MORGAN STANLEY CAPITAL TRUST VIII
(Fully and unconditionally guaranteed, to the extent described herein,
by Morgan Stanley)
April 19, 2007
To the Managers named in Schedule I hereto
for the Underwriters named in Schedule II hereto
Ladies and Gentlemen:
Morgan Stanley Capital Trust VIII, a statutory trust created under the Delaware Statutory Trust Act (the “Issuer Trust”), proposes to issue and sell to the underwriters named in Schedule II hereto (the “Underwriters”), for whom you are acting as managers (the “Managers”), the number of its capital securities identified in Schedule I hereto (the “Firm Capital Securities”). The Issuer Trust also proposes to issue and sell to the Underwriters not more than any additional number of Capital Securities identified in Schedule I hereto (the “Additional Capital Securities”) if and to the extent that you shall have determined to exercise, on behalf of the Underwriters, the right to purchase such Additional Capital Securities granted to the Underwriters herein. The Firm Capital Securities and the Additional Capital Securities are hereinafter collectively referred to as the “Capital Securities.” If the firm or firms listed in Schedule II hereto include only the Managers listed in Schedule I hereto, then the terms “Underwriters” and “Managers” as used herein shall each be deemed to refer to such firm or firms.
The Capital Securities will be guaranteed by Morgan Stanley, a Delaware corporation (the “Company”), to the extent described in the Time of Sale Prospectus (as defined below) with respect to distributions and amounts payable upon liquidation or redemption pursuant to a Capital Securities Guarantee Agreement, to be dated as of April 26, 2007, and executed and delivered by the Company and The Bank of New York, as trustee (the “Guarantee Trustee”), for the benefit of the holders from time to time of the Capital Securities (the “Guarantee”).

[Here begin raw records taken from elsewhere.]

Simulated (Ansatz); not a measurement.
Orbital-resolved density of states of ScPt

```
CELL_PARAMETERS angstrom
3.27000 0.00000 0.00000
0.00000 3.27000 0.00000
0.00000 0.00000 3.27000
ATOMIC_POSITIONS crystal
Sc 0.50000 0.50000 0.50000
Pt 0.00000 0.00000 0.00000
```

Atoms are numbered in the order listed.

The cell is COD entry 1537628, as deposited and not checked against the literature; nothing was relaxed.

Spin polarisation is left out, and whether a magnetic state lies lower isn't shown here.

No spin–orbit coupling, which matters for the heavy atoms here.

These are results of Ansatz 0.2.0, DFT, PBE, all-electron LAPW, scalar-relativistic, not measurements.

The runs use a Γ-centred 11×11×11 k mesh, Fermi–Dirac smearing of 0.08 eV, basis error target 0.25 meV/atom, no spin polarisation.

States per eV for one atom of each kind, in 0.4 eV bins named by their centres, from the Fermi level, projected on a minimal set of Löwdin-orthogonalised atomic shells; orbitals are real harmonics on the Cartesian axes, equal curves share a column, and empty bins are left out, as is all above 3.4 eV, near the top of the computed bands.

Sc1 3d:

The Issuer Trust will use the proceeds from the sale of the Capital Securities and the sale of Common Securities (as defined below) to purchase from the Company an aggregate principal amount of its Junior Subordinated Deferrable Interest Debentures (the “Junior Subordinated Debentures”) equal to the aggregate liquidation amount of the Capital Securities and Common Securities. The Junior Subordinated Debentures will be issued under a Junior Subordinated Indenture dated as of October 12, 2006 between the Company and The Bank of New York, as trustee (the “Debt Securities Trustee”) (the “Junior Subordinated Debt Indenture”). The Company will be the holder of one hundred percent of the common securities representing
undivided beneficial interests in the assets of the Issuer Trust (the “Common Securities” and, together with the Capital Securities, the “Trust Securities”). The Issuer Trust has been created under Delaware law pursuant to the filing of a Certificate of Trust (the “Certificate of Trust”) with the Secretary of State of the State of Delaware and, at the time of issuance of Trust Securities, will be governed by an Amended and Restated Trust Agreement (the “Trust Agreement”) among the Company, as depositor, The Bank of New York, as Property Trustee (the “Property Trustee”), The Bank of New York (Delaware), as Delaware Trustee (the “Delaware Trustee”) (collectively, the “Issuer Trustees”), and the Administrators (as defined below) and the holders from time to time of the Trust Securities. The Company, as holder of the Common Securities of the Issuer Trust, has appointed the Issuer Trustees and two individuals who are employees or officers of or affiliated with the Company to act as administrators with respect to the Issuer Trust (the “Administrators”). The Bank of New York, as Property Trustee, will act as Indenture Trustee for the purposes of the Trust Indenture Act of 1939, as amended (the “Trust Indenture Act”).